Beachville Café hosts Carnatic concert series this Margazhi

It is a truth universally acknowledged that a connoisseur of classical music, during Margazhi, must be in want of a sabha concert. Musical legends, the torch-bearers of the season, take over large auditoriums, drawing audiences in the thousands. But Chennai never stops there.

Across the city, musicians, singers, dancers, and artistes spill into sabhas big and small, and the committed listener moves through traffic and time itself, chasing one raaga after another. This year, however, an unconventional set of classical concerts will unfold not in a sabha, but beside softly whirring coffee machines at Beachville Coffee Roasters in Alwarpet.

The shift was driven less by novelty, and more by a shared sense of possibility. “We’ve been trying to build more community-oriented events at the café,” says Divya Jaishankar, founder of Beachville. “Margazhi is a season that revolves entirely around music and dance. After Aalaap organised a 13-day concert series for their 13th anniversary earlier this year, it felt like that format could be adapted to fit inside a café — more intimate, for a shorter duration,” she says. 

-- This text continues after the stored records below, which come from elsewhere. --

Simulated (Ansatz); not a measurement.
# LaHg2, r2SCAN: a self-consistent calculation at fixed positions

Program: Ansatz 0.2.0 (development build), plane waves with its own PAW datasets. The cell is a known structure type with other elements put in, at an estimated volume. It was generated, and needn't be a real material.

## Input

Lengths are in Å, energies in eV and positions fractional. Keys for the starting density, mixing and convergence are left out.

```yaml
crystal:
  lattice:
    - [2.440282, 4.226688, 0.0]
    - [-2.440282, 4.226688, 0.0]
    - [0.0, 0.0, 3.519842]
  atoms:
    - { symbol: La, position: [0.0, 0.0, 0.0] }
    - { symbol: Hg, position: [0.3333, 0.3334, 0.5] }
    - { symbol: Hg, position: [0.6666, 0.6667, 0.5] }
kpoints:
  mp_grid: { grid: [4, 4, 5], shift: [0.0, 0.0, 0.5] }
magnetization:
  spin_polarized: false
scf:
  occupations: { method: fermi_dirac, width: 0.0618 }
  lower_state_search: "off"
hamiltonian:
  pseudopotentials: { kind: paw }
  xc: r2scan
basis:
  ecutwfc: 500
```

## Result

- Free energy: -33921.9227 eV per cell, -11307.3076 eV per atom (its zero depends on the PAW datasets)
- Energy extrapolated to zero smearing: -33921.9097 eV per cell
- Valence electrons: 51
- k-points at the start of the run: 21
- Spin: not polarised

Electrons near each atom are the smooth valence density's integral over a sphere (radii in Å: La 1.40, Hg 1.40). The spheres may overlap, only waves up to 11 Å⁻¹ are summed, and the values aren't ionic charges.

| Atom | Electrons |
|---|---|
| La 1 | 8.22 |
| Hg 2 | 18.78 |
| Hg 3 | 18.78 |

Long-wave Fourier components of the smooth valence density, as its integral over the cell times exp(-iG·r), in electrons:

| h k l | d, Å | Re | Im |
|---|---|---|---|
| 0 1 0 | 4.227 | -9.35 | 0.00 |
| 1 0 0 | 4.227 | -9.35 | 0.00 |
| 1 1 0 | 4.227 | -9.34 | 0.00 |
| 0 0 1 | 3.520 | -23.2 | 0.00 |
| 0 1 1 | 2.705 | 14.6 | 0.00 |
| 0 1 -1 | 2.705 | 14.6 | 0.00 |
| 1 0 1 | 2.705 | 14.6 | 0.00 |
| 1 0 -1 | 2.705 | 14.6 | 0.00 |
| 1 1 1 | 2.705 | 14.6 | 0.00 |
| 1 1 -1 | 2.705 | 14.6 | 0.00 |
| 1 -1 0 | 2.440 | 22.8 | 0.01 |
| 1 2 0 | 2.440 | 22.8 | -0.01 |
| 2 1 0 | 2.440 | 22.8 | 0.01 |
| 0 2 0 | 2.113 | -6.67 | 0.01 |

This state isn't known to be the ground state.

Srinidhi Pennathur | Photo Credit: Special Arrangement

For Akhila Krishnamurthy, founder of Aalaap Concepts, the logic of the café is also about timing. “In Chennai, a few hours after lunch, people instinctively want a cup of coffee. So we placed the concerts at 3pm,” she says. The format, she adds, mirrors the Margazhi routine without replicating it. “People come, listen to a , and drink coffee. The music stays fully classical. What changes is how close you are to it, and how naturally it fits into the rhythm of the day.”

Singer Girijashankar Sundaresan, who will be performing with Kanjira artiste Sundar Kumar sees the café format as a way to return Carnatic music to its emotional essentials. “Classical music doesn’t have to be confined to auditoriums,” he says. “It can exist as an intimate conversation between a small group of people.”

His concert, Viraha, is built entirely around the idea of longing. Accompanied only by a kanjira, he performs without a melodic support instrument. “Without the violin or veena, the sound becomes very close, very present,” he says. “You don’t need to understand everything that’s happening. Just being with the music is enough.” 

Vignesh Ishwar | Photo Credit: Special Arrangement

Vignesh Ishwar treats the café setting as a prompt to rethink musical structure rather than atmosphere. “Alternative spaces make us reconsider how we present a concert,” he says. “The expectations are different, and that changes how both the artist and the listener engage with the music.”

His performance is conceived as a continuous one-hour immersion in Ragam Kambhoji, accompanied by thavil played by Sunil Kumar and kanjira. “The thavil isn’t just rhythmic, it’s melodic too. It accompanies the alapana, the improvisation, everything,” he explains. The set unfolds without breaks, one idea flowing into the next. “If someone listens, feels curious, and wants to explore the music further,” he adds, “that curiosity itself is the success.” 

At 21, Srinidhi Pennathur, the youngest performer in the series, sees the café concert as a gentle entry point rather than a rupture. “For someone unfamiliar with classical music, a setting like this can spark curiosity,” she says. “It makes you wonder what else the music has to offer.”

Girijashankar Sundaresan | Photo Credit: Special Arrangement

Her performance is a violin–ghatam concert with percussionist Ranganathan, a pairing she describes as intimate and responsive. “The ghatam gives a softer push to the violin. It allows the music to breathe,” she says. Beyond format, the freedom of the series matters to her. “It gives artists room to think about presentation, to explore ideas and emotions within the classical framework, but in ways that feel personal.”

Together, the concerts offer a quieter parallel to Margazhi’s familiar circuits, one that trades scale for proximity and formality for focus. In a season defined by abundance, these performances make a case for listening closely.